Viceroy Bali
When you book Viceroy Bali in Bali, Indonesia through our withIN by SLH partnership, your stay includes daily breakfast, room upgrades and a hotel credit.
Exclusive Booking Perks
- A credit worth $50-$100 (USD) per room, per stay to be spent only on extras such as F&B or Spa, only on property and during the stay
- Daily Continental breakfast for two people
- Room upgrade to next room category, subject to availability at the time of check-in
- Early check-in, subject to availability at the time of check-in
- Late check-out, subject to availability
Location
The property sits in Petulu, a village in Ubud's verdant uplands where egrets descend by the thousands at dusk. This is Bali's cultural heartland, removed from the coastal sprawl, where the air is thick with incense and frangipani. Rice terraces cascade down hillsides in sculptural green steps, tended by farming cooperatives bound to the subak water-sharing system, a UNESCO-recognized philosophy linking temples, hydrology, and Balinese Hinduism. The island is Indonesia's only Hindu-majority province, and that devotion saturates Ubud: offerings appear on doorsteps each morning, gamelan rehearsals drift from community pavilions, and temple ceremonies unfold with processions of lace and gold leaf.

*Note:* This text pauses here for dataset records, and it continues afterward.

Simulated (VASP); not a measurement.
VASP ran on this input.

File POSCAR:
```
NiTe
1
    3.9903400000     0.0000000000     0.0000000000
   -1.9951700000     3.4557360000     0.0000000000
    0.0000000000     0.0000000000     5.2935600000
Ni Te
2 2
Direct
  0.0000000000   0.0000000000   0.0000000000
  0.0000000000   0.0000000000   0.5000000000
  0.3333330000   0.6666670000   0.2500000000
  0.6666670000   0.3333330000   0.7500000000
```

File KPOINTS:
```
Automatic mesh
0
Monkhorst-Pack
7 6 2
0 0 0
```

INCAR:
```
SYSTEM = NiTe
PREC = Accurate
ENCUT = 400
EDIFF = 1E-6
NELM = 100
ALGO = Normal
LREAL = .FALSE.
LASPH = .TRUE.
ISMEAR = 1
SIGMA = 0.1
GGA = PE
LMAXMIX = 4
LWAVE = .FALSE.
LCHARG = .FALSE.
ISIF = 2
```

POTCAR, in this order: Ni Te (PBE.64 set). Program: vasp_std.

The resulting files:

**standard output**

Ubud Market, just over two kilometres away, is a sensory jolt of woven baskets, carved wooden masks, and ikat textiles stacked in narrow stalls. Walk south through Peliatan and you pass gallery courtyards and dance studios where legong dancers in silk practice the sharp flick of fingers, the tremor of eyes. The town center pulses with art: Ubud has been a magnet for painters and sculptors since the 1930s, and that legacy persists in studios tucked behind banyan trees.
Denpasar's Ngurah Rai International Airport is 31 kilometres south, about an hour's drive through terraced valleys and roadside shrines draped in black-and-white checkered cloth.
The subak rice terraces near Tegallalang, a few kilometres north, are the most accessible expression of Bali's UNESCO-listed Cultural Landscape, where stone aqueducts and canal gates choreograph water flow according to temple calendars. Walk the ridge paths at dawn and you see farmers knee-deep in flooded paddies, planting green shoots in rhythmic rows. Closer to the property, Sayan waterfall and Pengibul Waterfall carve through jungle gorges, the latter requiring a steep descent but rewarding with a rock pool shaded by ferns and moss. Start with a visit to Ubud Street Market, then book a late breakfast at one of the town's warungs for lawar salad, minced meat spiced with Balinese long pepper and grated coconut, or babi guling, spit-roasted suckling pig with crackling skin and turmeric-stained flesh.
The Pasar Desa Adat Mas, five kilometres south, shifts from tourist goods to daily commerce: vendors selling jackfruit, snake fruit, and bundles of lemongrass. On the coast, Pantai Lebih and Pantai Masceti, around 13 kilometres east, are black-sand beaches framed by fishing boats and temple processions, far quieter than the southern surf towns. Crystal Divers in Sanur, 22 kilometres southeast, runs dives to coral walls and the Liberty wreck off Tulamben.
July and August are the driest months, when the air sharpens and temple flags snap in steady winds. Mornings are cool enough for temple walks without wilting, and the terraces turn from emerald to tawny gold as rice ripens. Afternoons hover around 28°C, warm but not oppressive, with clear skies that last into evening.
The wet season, from December through March, brings afternoon downpours that drum on palm roofs and turn dirt paths to red mud. The landscape surges green, waterfalls swell to roaring white curtains, and the air hangs heavy with moisture. April and May are transition months, still humid but with longer dry spells, and the island feels lush without the daily deluge.
September through November is the sweet spot: the rain has eased, the rice terraces are verdant, and temple ceremonies proliferate as harvest season begins. Crowds thin after the August peak, and the light takes on a honeyed quality in the late afternoon.